Bolivia’s president is expected to push for higher prices for the country’s gas exports at a meeting with the Brazilian president on Tuesday, claiming popular backing for his hydro­carbons policy following elections to an assembly to rewrite the country’s constitution.

Evo Morales’s Movement to Socialism (MAS) party looked on course to win 134 seats in the 255-seat body following Sunday’s election, more than twice the number of its nearest rival.

However, as expected, it failed to gain the two-thirds majority it would need to pass constitutional proposals within the assembly. The government also secured a nationwide No vote in a simultaneous referendum on regional autonomy.

“We have won in three ways: the No triumphed; we gained more than 60 per cent of the votes; and we achieved an absolute majority in the constituent assembly,” Mr Morales said.

The constituent assembly election, which had failed to generate anything reminiscent of the excitement of Mr Morales’s landslide victory last December, was widely seen as a litmus test of the leftwing leader’s five-month administration.

Many analysts had expected the government to be dealt a blow on the autonomy issue and to see a reduction in its support as middle-class voters drifted away. But instead, Mr Morales’s party won about the same proportion of the votes as it did in the general elections.

The president said voters had backed a decree his government issued in May “nationalising” the country’s gas sector, the second-largest in the region.

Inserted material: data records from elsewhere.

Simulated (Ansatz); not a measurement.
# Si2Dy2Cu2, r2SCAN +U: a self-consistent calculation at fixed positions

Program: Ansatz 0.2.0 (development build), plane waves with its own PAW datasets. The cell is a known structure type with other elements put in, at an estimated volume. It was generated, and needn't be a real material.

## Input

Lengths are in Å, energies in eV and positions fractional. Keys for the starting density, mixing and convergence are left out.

“With this support, we have consolidated the nationalisation of hydrocarbons and all our natural resources, and we have consolidated the process of change,” he said.

Mr Morales’s most pressing task is to follow through on his “nationalisation” plan by negotiating higher prices for gas exports from Bolivia to Brazil. He is due to arrive in Caracas on Tuesday to speak to Luiz Inácio Lula da Silva, Brazil’s president, at the sidelines of a summit of Mercosur, the South American trade bloc, of which Bolivia is not a member.

Petrobras, Brazil’s state-controlled energy company, is the biggest foreign investor in Bolivia and the largest buyer of the country’s gas exports, consuming some 26m cubic metres a day.

Brazil currently pays about $4 (€3.10, £2.20) per million BTUs for Bolivian gas. Andrés Soliz, Bolivia’s hydrocarbons minister, says the Morales administration is hoping to negotiate a price increase of some 87 per cent, to $7.50, although a more realistic figure might be closer to $5, which Argentina last week agreed to pay for its gas imports from Bolivia.

Domestically, the biggest problem facing Mr Morales is the question of regional autonomy. Although Mr Morales managed to quash the autonomy campaign at national level – with some 54 per cent of voters supporting his No campaign – he will probably have to compromise with Bolivia’s four lowland departments, all of which voted decisively in favour of greater regional devolution.

As the results came out on Sunday night, people poured on to the streets of Santa Cruz, Bolivia’s second city, in the south-east, and home of the autonomy movement, to celebrate a Yes vote of about 73 per cent. Rubén Costas, the departmental prefect, told the crowd they had now assured the autonomy of Santa Cruz.

Since the government is likely to find it difficult to impose its will on the constituent assembly, it could instead sideline the body and continue to implement its programme through presidential decree.

Mr Morales has largely ignored Congress, in which the MAS has a majority, since he took power in January, emitting declarations on gas, economic policy, foreign affairs and social issues without consulting the legislature.